This is a speech I gave to the Paraparaumu RSA Dawn Service on 25 April 2004. It’s posted as part of my archival effort on this blog.
Last year at this time, I marched with my mother in the Hastings dawn service. It was a typically brisk Hawke’s Bay morning and the format was unchanged. It took me back to the last time I stood at that cenotaph, prior to enlisting in the mid 70s.
For many years we have commemorated. But when we gather in remembrance or repeat the line ‘lest we forget’ what do we remember? What is it that we are remembering not to forget? Why Dawn?
Dawn is such an evocative time.
For servicemen and women, it is a time rich in nostalgia. Of dawn stand-to. Lying on cold ground behind a rifle or machine gun occasionally catching a glimpse of your own unit’s clearing patrols moving around the perimeter. Of seeing the sun’s first rays from your post on a ship or your aircraft cockpit. Of having your parachute equipment checked one last time. Of climbing down cargo nets from a warship into landing craft in a heavy sea. Seeing the New Zealand flag slide up the mast.

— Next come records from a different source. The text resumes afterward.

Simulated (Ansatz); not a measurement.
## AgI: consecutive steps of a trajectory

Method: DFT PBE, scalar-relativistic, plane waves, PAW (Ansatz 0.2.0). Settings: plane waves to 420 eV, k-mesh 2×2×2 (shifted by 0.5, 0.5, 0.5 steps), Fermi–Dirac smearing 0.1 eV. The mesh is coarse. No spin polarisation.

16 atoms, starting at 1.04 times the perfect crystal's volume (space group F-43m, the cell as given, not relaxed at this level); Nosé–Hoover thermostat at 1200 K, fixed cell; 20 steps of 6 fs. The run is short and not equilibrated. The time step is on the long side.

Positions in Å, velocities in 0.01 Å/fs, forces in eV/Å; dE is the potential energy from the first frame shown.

There is no doubt that every nation owes a tremendous debt to those that are prepared to fight for freedom. While it has become popular in some circles to write books about why people signed up for the two world wars – an adventure with the mates or to escape a boring or unsatisfactory home life – little thought is given to the fact that the reason is surpassed by reality on day 1. Service life is inherently dangerous, even in training. Most operational environments are extremely uncomfortable to just exist in. Certainly, my two peacekeeping stints, in the Sinai desert and East Timor, rammed home to me the reality that just staying alive is tricky, even without someone trying to kill you. Heat, cold, bad water, animals, insects and rashes that don’t go away with a good Dettol scrubbing are all part of the deal.
But the human mind is incredibly resilient. We quickly forget the privations, the terror and the sadness and our minds readily focus on the humour, the practical jokes and the characters we knew. Sometimes, perhaps in a private moment, we surprise ourselves by shedding a tear for no apparent reason. The Last Post or a lament played on the pipes might be all it takes to release pent up emotion.
As the old Scottish saying goes…whas like us? Damn few and they’re mostly daid!
Is military action what shaped us as a nation? I think it is too early to tell. Also too early to assess is the meaning of the increased turnouts to ANZAC Day. Are our young people coming to find out more about their families? I think there is a multitude of reasons why numbers are increasing. However, I don’t see evidence of this shaping our nation. What I do see is charitable groups and service organisations struggling to find and retain willing volunteers. People are often more prepared to pay than serve. The concept of ‘what your time is worth’ is king. We know, when you are walking, carrying a wounded mate…time is not king…you just put one foot in front of the other for as long as it takes to get where you are going.
Different governments buy more or less new military hardware. Or they emphasise pay and conditions for service personnel. Or they develop or destroy alliances. We know how to just get on with it regardless. But our beautiful, intelligent and talented offspring are being swept along in a wave of individualism, passing up the option of the greater good and therefore ignoring the most important lesson that we thought we brought back from our experience…service before self. Heroes today are sports stars, rock musicians and entrepreneurs. Short performance individuals – not low-profile grafters and toilers, the people who keep the world going.
So, there is no doubt in my mind that our greatest challenge is still ahead of us. We know that it is simply not realistic for our younger generations to learn the formative lessons of our experience in the same way we did. But the oft touted concept of military service shaping the nation is irrelevant if we don’t find some means of imbuing our young people with the ethos of service.
We have to look to ourselves. We must lead by example. We must remain relevant to them. We will not do that by living in the past; by seeking a return to the good old days. We will not draw them to us by rubbishing their music or their clothes. Neither will we do it by racism, sexism or inflexibility in our own thinking. We must ask the hard questions of ourselves and our structures – why, for instance, do so few younger service personnel join RSAs?
We’ve faced big challenges before. We can face this one. Because if we don’t, the sacrifice of our mates, though not forgotten, will surely be diminished.
Who do I think about during the ode? I think of my service mates who are gone…Waata, Steve, my father Robert, an ex Aussie signaler. I also think about the living. The characters – George who will wear a kilt to absolutely anything; Mike who built a massive bar operation based on two cans of beer per man per day (perhaps) and used the profits for soldier welfare. Many of you standing in the parade today. Lest we forget ourselves. Good on you. And good on those who have served their nation and who have gone before us. It was and still is all about one thing … FREEDOM!